Unix Technical Forum

Re: On-disk bitmap index patch

This is a discussion on Re: On-disk bitmap index patch within the pgsql Hackers forums, part of the PostgreSQL category; --> I think we do know, have you reviewed the results in the briefing? - Luke Sent from my GoodLink ...


Go Back   Unix Technical Forum > Database Server Software > PostgreSQL > pgsql Hackers

FAQ Members List Calendar Search Today's Posts Mark Forums Read
  #1 (permalink)  
Old 04-12-2008, 04:39 AM
Luke Lonergan
 
Posts: n/a
Default Re: On-disk bitmap index patch

I think we do know, have you reviewed the results in the briefing?


- Luke

Sent from my GoodLink synchronized handheld (www.good.com)

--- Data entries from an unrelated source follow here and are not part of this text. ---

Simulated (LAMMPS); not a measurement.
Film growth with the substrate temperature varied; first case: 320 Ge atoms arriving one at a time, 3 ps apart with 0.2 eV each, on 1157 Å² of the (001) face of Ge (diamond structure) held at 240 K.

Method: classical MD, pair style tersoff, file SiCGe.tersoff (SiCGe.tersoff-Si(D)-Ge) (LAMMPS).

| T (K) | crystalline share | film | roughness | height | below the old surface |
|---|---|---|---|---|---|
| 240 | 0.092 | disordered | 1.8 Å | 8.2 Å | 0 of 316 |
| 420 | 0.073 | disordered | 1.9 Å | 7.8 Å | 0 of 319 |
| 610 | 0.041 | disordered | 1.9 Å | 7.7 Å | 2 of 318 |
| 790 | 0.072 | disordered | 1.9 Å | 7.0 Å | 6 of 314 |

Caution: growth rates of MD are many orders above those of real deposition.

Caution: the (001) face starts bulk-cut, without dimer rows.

-----Original Message-----
From: mark@mark.mielke.cc [mailto:mark@mark.mielke.cc]
Sent: Tuesday, July 25, 2006 01:09 AM Eastern Standard Time
To: Tom Lane
Cc: Bruce Momjian; Jie Zhang; Hannu Krosing; Gavin Sherry; pgsql-hackers@postgresql.org; Luke Lonergan
Subject: Re: [HACKERS] On-disk bitmap index patch

On Tue, Jul 25, 2006 at 12:36:42AM -0400, Tom Lane wrote:
> mark@mark.mielke.cc writes:
> > Reading 1/4, for a larger table, has a good chance of being faster than
> > reading 4/4 of the table. :-)

> Really?
>
> If you have to hit one tuple out of four, it's pretty much guaranteed
> that you will need to fetch every heap page. So using an index provides
> zero I/O savings on the heap side, and any fetches needed to read the
> index are pure cost. Now you have to demonstrate that the CPU costs
> involved in processing the index are significantly cheaper than the cost
> of just testing the WHERE qual at every heap tuple --- not a bet that's
> likely to win at a one-in-four ratio.


Haha. Of course - but that's assuming uniform spread of the values.
Next I would try clustering the table on the bitmap index... :-)

My databases aren't as large as many of yours. Most or all of them
will fit in 1 Gbytes of RAM. The I/O cost isn't substantial for these,
but the WHERE clause might be.

But yeah - we don't know. Waste of code or performance boost.

Cheers,
mark

--
mark@mielke.cc / markm@ncf.ca / markm@nortel.com __________________________
.. . _ ._ . . .__ . . ._. .__ . . . .__ | Neighbourhood Coder
|\/| |_| |_| |/ |_ |\/| | |_ | |/ |_ |
| | | | | \ | \ |__ . | | .|. |__ |__ | \ |__ | Ottawa, Ontario, Canada

One ring to rule them all, one ring to find them, one ring to bring them all
and in the darkness bind them...

http://mark.mielke.cc/




---------------------------(end of broadcast)---------------------------
TIP 5: don't forget to increase your free space map settings

Digg this Post!Add Post to del.icio.usBookmark Post in TechnoratiFurl this Post!
Reply With Quote
  #2 (permalink)  
Old 04-12-2008, 04:41 AM
Tom Lane
 
Posts: n/a
Default Re: On-disk bitmap index patch

"Luke Lonergan" <LLonergan@greenplum.com> writes:
> I think we do know, have you reviewed the results in the briefing?


I find those results moderately unconvincing, primarily because they
are based on choosing the least efficient possible data representation
(viz char(n)), and thus the btree indexes suffer severe and quite
artificial bloat. A database schema chosen with even minimal attention
to PG-specific tuning would probably have btree indexes half the size.
That wouldn't completely eliminate the performance differential shown,
but it would bring it down into the ballpark where you have to question
whether it makes sense to support another index AM.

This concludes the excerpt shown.